In the aftermath of the destruction of Malaysia Airlines Flight 17 over the Donetsk region of Ukraine last July, two parallel investigations were launched by the Dutch governmment: one a civil inquiry to establish the cause of the incident, the other a criminal inquiry to establish responsibility. The first was completed last month, when the Dutch Safety Board released a report entitled “Crash of Malaysia Airlines flight MH17.” It concluded that the plane had been struck by a missile fired by a Russian-made Buk surface-to-air missile (SAM) launcher. Responsibility for the deed has yet to be assigned; the Dutch prosecutor’s office is expected to release its findings next year.
Those findings, I think, will surprise many people.
The commonly accepted scenario is that rebels obtained a Buk missile launcher and, believing that they were attacking a Ukrainian military transport, fired upon and destroyed a Malaysia Airlines 777 by mistake. In this telling, no one was truly to blame—it was all a big mistake, the kind of tragic misunderstanding that is all to common in war.
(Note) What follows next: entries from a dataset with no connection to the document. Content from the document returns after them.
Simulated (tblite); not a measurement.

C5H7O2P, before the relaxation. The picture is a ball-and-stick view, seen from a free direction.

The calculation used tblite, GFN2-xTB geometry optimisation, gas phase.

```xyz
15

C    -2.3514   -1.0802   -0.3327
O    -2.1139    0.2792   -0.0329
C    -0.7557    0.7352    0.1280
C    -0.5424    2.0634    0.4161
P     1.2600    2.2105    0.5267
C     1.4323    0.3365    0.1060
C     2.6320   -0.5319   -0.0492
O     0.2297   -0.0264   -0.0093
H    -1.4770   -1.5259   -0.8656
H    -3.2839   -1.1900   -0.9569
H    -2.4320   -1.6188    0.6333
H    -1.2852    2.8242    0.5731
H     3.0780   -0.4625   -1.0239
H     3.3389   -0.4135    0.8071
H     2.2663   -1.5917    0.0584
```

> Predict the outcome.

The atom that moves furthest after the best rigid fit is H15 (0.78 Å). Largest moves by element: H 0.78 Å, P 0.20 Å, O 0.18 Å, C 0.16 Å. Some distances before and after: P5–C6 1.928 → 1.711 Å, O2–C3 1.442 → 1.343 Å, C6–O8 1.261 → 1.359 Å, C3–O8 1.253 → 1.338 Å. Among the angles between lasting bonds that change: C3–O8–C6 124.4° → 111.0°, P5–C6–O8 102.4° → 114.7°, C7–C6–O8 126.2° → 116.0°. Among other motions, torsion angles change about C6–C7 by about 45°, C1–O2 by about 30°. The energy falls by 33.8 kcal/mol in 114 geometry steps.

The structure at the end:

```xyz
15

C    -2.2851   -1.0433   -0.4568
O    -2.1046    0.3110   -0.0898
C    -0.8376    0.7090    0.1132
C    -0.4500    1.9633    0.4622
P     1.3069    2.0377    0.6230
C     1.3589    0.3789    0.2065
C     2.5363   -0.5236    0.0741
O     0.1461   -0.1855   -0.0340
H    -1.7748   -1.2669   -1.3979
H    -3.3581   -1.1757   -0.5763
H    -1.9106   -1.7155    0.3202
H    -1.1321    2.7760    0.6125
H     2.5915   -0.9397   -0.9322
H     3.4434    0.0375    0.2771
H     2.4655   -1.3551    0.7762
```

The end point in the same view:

There is ample evidence for this narrative. Russian media reported that on June 29 the rebels had captured a Buk missile launcher. On July 14, a Ukrainian Antonov An-26 military transport plane was shot down over eastern Ukraine while flying at an altitude of 20,000 feet. On July 16, a Ukrainian Sukhoi Su-25 attack jet was shot down while flying at a similar altitude. Then, on July 17, a rebel commander named Igor Girkin boasted on social media that his forces had shot down another Antonov-26 transport plane belonging to the Ukrainian military. Girkin, a colonel in Russian military intelligence declared that “In the vicinity of Torez, we just downed a plane, an AN-26.”
The post was soon after deleted, but not before it was picked up by mainstream Russian media.